“Of all things that tax a man’s patience, there’s nothing to compare with a stuck zipper” – Unknown
Does it seem like you are forever struggling with zippers on jackets, tall boots, gear bags, breeches, jeans and paddock boots?
Have you ever wondered, “Why can’t someone make a stronger zipper?”
What we fail to realize until it’s too late is that, like most types of equestrian gear, zippers require regular maintenance to prolong their lives.
The zipper is, without a doubt, the most under-appreciated fastener on today’s equestrian equipment. It is frequently taken for granted until it fails to do its job.
Dirt, sand, grit, and debris will find a way inside and alongside the zipper coils – this will surely do damage. A more common cause of zipper failure is general abuse, such as forcing the zipper open or closed, yanking on the zipper slider or trying to close the zipper when a piece of fabric or thread is on the zipper track. This will result in damage to the zipper teeth and/or the slider.
Purchasing tall boots that are just too tight, with the idea that they will stretch with wear, also puts a strain on zippers.
Regular maintenance and a little respect will keep your zippers in top condition, prevent zipper failure, and can help them last a lifetime.
Following are some tips to enhance the life span of your nylon, plastic or metal zippers.
General Zipper Care Instructions
Keep zippers clean. Use water and a small, soft brush (an old toothbrush works great) to clean between the zipper teeth to remove harmful sand, dirt and salt deposits that lead to zipper jam.
Wipe down and dry zippers naturally, away from artificial heat sources.
Use a zipper cleaner/lubricant to keep your zippers in tip-top shape.
Slow your zipping pace when closing a zipper. Pull your zipper sides together first and then slowly zip up. Never force the zipper. The zipper should close easily.
Always ensure that the zipper tab locks into position at the top with the zipper tab pointing downwards.
Footwear Zipper Care Instructions
Always pull the zipper down completely before placing your foot inside the boot or taking your foot out.
When placing your foot inside the boot, avoid coming in contact with the open zipper or putting pressure on that area. A shoe horn is a great accessory when slipping into tall boots.

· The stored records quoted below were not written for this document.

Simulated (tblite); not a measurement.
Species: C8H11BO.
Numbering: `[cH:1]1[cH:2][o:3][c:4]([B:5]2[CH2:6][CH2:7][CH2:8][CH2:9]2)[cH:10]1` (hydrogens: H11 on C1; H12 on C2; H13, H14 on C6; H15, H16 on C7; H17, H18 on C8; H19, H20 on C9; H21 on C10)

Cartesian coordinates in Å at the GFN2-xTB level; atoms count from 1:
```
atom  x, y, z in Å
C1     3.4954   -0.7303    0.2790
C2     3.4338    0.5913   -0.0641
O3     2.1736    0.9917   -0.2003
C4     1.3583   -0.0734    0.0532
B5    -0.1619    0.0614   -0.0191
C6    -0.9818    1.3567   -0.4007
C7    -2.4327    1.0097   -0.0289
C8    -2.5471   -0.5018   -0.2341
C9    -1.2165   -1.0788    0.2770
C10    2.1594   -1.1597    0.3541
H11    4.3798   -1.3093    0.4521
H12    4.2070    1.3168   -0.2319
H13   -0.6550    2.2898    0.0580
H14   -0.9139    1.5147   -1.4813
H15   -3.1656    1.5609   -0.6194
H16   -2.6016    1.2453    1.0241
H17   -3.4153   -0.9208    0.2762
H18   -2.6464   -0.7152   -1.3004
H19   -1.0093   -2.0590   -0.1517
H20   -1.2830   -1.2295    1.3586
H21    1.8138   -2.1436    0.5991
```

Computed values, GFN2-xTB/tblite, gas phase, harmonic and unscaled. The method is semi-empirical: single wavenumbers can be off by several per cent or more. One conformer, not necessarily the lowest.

Using boot trees is recommended. Boot trees will prevent the shaft of the boot from collapsing thus placing added pressure on the teeth of the zipper. The use of boot trees will also help maintain the overall shape of the shaft.
Boot jacks should be used with caution. Constantly placing pressure on the back of the boot can cause harm to the heel and zipper. Never remove your boots by placing the toe of one boot on the back of the other. This will also cause damage. We suggest removing boots while sitting. Place one hand at the toe of the boot and one hand at the back while gently sliding your foot out of the boot.
Apparel Zipper Care Instructions – Jackets, Breeches, Jeans, etc.
Zip-up all zippers on garments that will be placed in a washing machine. Doing so will prevent the zipper from snagging on other items, harming the teeth of the zipper. This will also prevent your zipper from snagging on and doing damage to other items in the wash.
Tips and Tricks for your Zips:
Nothing can ruin a day at a horse show like a sticky zipper on your boot that won’t close. But before you grab for the electrical tape or run out to spend money on a replacement pair of boots, follow these simple tips to unstick that sticky zipper:
Step 1. Locate the spot where the zipper is getting stuck and pull the zipper back away from this area.
Step 2. Make sure the area is free of dirt and debris.
Step 3. Apply a small amount of Chapstick, candle wax or bar soap to the problem area on both sides of the zipper.
Step 4. Slowly zip the zipper back and forth across the problem area until the zipper is working freely.
Taking care of your zippers will help avoid any future problems and your zippers will give you many years of loyal service and the zipper could even outlast the product it’s attached to!